ISAACS: That's right. It could be thousands, and they're not necessarily well defined apart from each other. What then happens is that when you observe the system you find the electron or the particle in only one particular place. What's said to happen is that that realm of possibilities which was inherent in the situation becomes collapsed from being diffused out, almost like some kind of spatial cloud, into one particular event, and hence we talk of the collapse of the state vector.

MISHLOVE: There's a sense, then, in which the very physical world, as we observe it -- all of this nuts and bolts and knock on wood, etcetera -- is actually created by our act of observing it.

ISAACS: That is a very interesting viewpoint, because working in psychokinesis one is very aware of the way that events are being created, apparently by people's conscious or unconscious intention. The idea is around in parapsychology that perhaps large aspects of the world are created by people, and that maybe what we're living in is a mind-dominated universe where the human race has come to a consensus as to what things should be like, and the world therefore operates along those lines. And if as a group we totally changed our minds, then the planet might operate in a different way. This kind of viewpoint was first really clearly summed up by the German philosopher Kant, who said that it's only human beings who impose the notion of space and time on what is really a sort of smeared-out existence without things being separate from each other -- very much as the English philosopher and physicist David Bohm talks about it, in his notion of the implicate order, in which the universe exists most of the time, and what we see are just eruptions out of this sort of void.
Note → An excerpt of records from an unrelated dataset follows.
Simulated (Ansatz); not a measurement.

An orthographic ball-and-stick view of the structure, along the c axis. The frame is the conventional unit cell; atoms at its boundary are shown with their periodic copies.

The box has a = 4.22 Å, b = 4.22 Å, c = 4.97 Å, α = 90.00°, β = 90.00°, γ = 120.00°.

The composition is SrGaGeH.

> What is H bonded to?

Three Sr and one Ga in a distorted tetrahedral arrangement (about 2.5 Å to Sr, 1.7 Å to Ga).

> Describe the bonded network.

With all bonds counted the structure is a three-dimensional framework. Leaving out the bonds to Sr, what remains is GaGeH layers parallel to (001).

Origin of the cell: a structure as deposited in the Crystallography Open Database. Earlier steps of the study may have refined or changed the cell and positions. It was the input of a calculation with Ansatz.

MISHLOVE: In other words, we have a physical world, or we observe the world around us to be physical. We have the laws of physics. But in effect, all of our laws of physics, all of our observations, are generated by our brains, or by our nervous systems, or perhaps by our minds.

ISAACS: That's true. When you say "by our minds," one of the things that interests me in the parapsychological theories of the existence of minds separate from bodies is that parapsychologists have wanted to produce a picture of the mind which is more detailed, and especially more detailed in talking about the relationship between the mind and the brain, than anybody ever has done so before. And there were two British theoreticians, Thouless, who was a professor at Cambridge University, and V.P. Weisner, who was also at Cambridge, who produced a theory of dualism, which said that the mind in its relationship to its brain uses psychokinesis, the ability to affect matter, to initiate the voluntary action of the body, and uses ESP to scan the brain. In this case the brain becomes this very sophisticated sensory system for scanning its environment, preprocessing information, and then displaying it to the mind entity, which reads the information off the surface of the cortex by ESP. This is an important theory, because in some final sense it gives a place for ESP and psychokinesis. It gives a reason why they should be in the world, because otherwise they just appear to be rather strange and bizarre, rather meaningless peripheral features of the world.

MISHLOVE: It also suggests then that any individual who is able to use their brain to function in the world is automatically psychic, at least internally, within themselves.

ISAACS: That's right. And the problem of using psychic ability becomes the problem of taking the attention of the mind entity away from the brain and going directly into the physical world, as in clairvoyance, or maybe into somebody else's brain or perhaps somebody else's mind, as in telepathy, and then, if you are able to take your mind power, so to speak, and use it directly on the physical world, you then have psychokinesis.

MISHLOVE: It addresses an interesting question, and that is, when out of an act of pure will I decide, say, to lift my hand, how did I do that?

ISAACS: Well, the neurophysiologists such as Eccles and Penfield would say that what happened was that your mind manipulated your brain in such a way as to initiate that series of voluntary actions.

MISHLOVE: How is that view regarded in science?

ISAACS: Well, the view is not taken seriously at all, because it's not yet proven. The difficult thing about dualist theories is it's very difficult to prove that they're true. One of the things I've been interested in doing is to see if we could deduce provable, empirical, experimentally testable consequences from dualist theories of mind.

MISHLOVE: It would seem, insofar as science is a search for order and for elegance in the universe, that a dualistic theory would always somehow be unsatisfying, that people would always want to get to the ground of existence, in which mind and matter are somehow really unified.

ISAACS: That's true. The parapsychologist J.B. Rhine certainly thought that. He thought that we had to acknowledge that there was a mind entity. But he thought that on a more fundamental level of existence of the universe, in order for mind and matter to simply interact at all, there must be some more fundamental substratum which was the ground in which that interaction occurred. That view is called neutral monism, because the ground of the interaction is neutral as between mind and matter.

MISHLOVE: I think there's an interesting synchronicity at play here, in that parapsychologists use the word psi to describe psychic phenomena, extrasensory perception, and psychokinesis, and yet in physics psi waves are used to refer to the probability waves, the probability functions, that underlie physical phenomena. Maybe that is the ground.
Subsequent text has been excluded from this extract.